Emulators Vs Simulators vs Real Devices

Okay. So diving into emulators and simulators versus real devices. To start emulators and simulators. We have emulators for Android devices and we have simulators for iOS devices. The pros of emulators and simulators are that they're free, they're easily available and open source. There is a wide range of devices and an operating excuse me, there is a wide range of devices and OS offered. It does provide rich debugging and catches any unexpected functional behavior. And more or less it is quick and convenient.
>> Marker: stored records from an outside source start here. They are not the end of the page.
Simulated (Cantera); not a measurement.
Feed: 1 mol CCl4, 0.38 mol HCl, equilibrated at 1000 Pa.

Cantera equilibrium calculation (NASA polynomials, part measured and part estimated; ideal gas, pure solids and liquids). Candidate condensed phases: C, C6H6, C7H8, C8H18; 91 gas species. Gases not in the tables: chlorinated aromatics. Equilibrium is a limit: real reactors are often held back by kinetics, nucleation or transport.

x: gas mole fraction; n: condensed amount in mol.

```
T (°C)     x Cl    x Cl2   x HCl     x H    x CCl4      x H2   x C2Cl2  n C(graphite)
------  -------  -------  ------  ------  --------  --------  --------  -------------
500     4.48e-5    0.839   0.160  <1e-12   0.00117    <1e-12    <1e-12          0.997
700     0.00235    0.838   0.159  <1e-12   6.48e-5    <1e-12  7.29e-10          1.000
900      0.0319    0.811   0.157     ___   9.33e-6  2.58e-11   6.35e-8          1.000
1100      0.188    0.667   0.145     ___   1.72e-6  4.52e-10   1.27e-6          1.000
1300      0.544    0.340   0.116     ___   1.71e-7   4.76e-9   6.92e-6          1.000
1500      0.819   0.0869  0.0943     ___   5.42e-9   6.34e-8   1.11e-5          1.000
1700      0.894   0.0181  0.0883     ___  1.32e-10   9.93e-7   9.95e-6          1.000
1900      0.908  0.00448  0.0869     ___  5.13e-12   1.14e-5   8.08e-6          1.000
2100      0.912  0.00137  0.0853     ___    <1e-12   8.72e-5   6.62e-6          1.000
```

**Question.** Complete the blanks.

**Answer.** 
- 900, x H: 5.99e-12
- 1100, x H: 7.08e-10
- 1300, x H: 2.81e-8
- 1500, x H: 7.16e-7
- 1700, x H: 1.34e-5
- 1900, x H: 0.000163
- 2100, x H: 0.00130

When we're looking at the timeline of testing, we're looking at the infinity loop of the software development lifecycle. Where we have nonfunctional testing kind of pre-production and I'm sorry, functional testing pre-production and nonfunctional testing, more post-production. The farthest you shift left, the more defects that can be found, the more defects found, and the cheaper it is to then correct.

Emulators and simulators are fantastic for shifting the farthest left to get started on functional testing. However, there are cons to this being that you cannot emulate and simulate real-life data or real-time data. The testing, accuracy and reliability, and speed. So with emulators and simulators, it's a very vanilla-type operating system with the wide range of devices that we currently have in the market. There is a good bit of complexity to these devices.

Emulators and simulators really fall short of being able to emulate or simulate these complex behaviors so you don't get the most accurate, reliable testing in place. And once again it does not accurately reflect real-world scenarios. So great for starting out, coding out, and making sure that your functional tests can get started as quickly as possible.

You can use emulators and simulators because they're free, easily available, and open source. But you're going to lack a lot of functionality with emulators and simulators. For real devices. It is the most reliable in testing because you're testing as if you are the user themselves using your application and you have the full testing coverage so you can shift the farthest left and use real devices right off the gate as well. And you can use real devices through the entirety of your software development lifecycle so that you do ensure that you're getting the most accurate understanding of user experience, the most accurate understanding of your application, and how it's working on real devices. And you can even go further into nonfunctional testing, such as performance testing and load testing on a real device.

At Kobiton, we like to call it kind of the exhaust your application is putting off on a real device that can only be captured on a real device, not an emulator or simulator. So a good example of that is, say, battery drainage. So how much does your application drain the battery of a real device? You obviously cannot quite test that on an emulator or simulator. The cons to real devices are that it is costly. I think devices now are almost mini computers in your pocket that cost well over 1200 dollars.

So you're very limited to the number of devices that you have, limited availability. And also it's hard to manage physical resources. So there is someone that needs to be in place to keep up on updates to ensure that everything is working as expected to begin testing. There's far more complexity with real devices and emulators and simulators that do bring a con to using real devices. However, nothing beats the real deal.

Real devices will always help in ensuring that your testing you have your full testing coverage. How I suggest using either emulators and simulators and real devices is that once again, when you ship the farthest left, use the free and open-source easily available emulator simulators. When it comes down to your maintenance testing, to your nonfunctional testing, to kind of getting more of those real-world scenarios prior to pushing to production.

I would suggest using real devices so that you once again, have the most accurate and reliable of your testing performed and you get the best understanding of your user experience. Just quickly diving into what we call device fragmentation. So there are thousands of devices in the market. It seems this fragmentation is one split off from another split off from one operating system version to the next operating system version and so on.

Here are a wide variety of devices on the market. So in addition to complexities and mobile test automation, device availability is a huge blocker for testing and automation. You don't have access to these wide ranges of devices. You have Android playing there doing their thing, you have iOS doing a completely different thing. And it's very difficult to have device availability given device fragmentation.

So with this wide range of devices stemming from Android and iOS with different OS versions and features that also come with different screen sizes, so now you have your tablets and your iPads compared to your, say, iPhone mini-screens. They're going to have different sizes and different resolutions to consider. Emulators and Simulators can help bridge that gap. But it also comes with multiple capability disadvantages.

So as I mentioned before, emulators are very vanilla. They're going to have a very basic operating system for you to test on. Real devices, help bridge the gap whenever emulators and simulators fall short of any disadvantages. But again, it comes at a cost and is hard to maintain. So why not use the best of both roads?

Again, I highly recommend using emulators and simulators to kind of be the I don't wanna say crutch but be available to you because it is free and it's a great resource to have. But of course, once again, nothing beats the real deal of testing on real devices.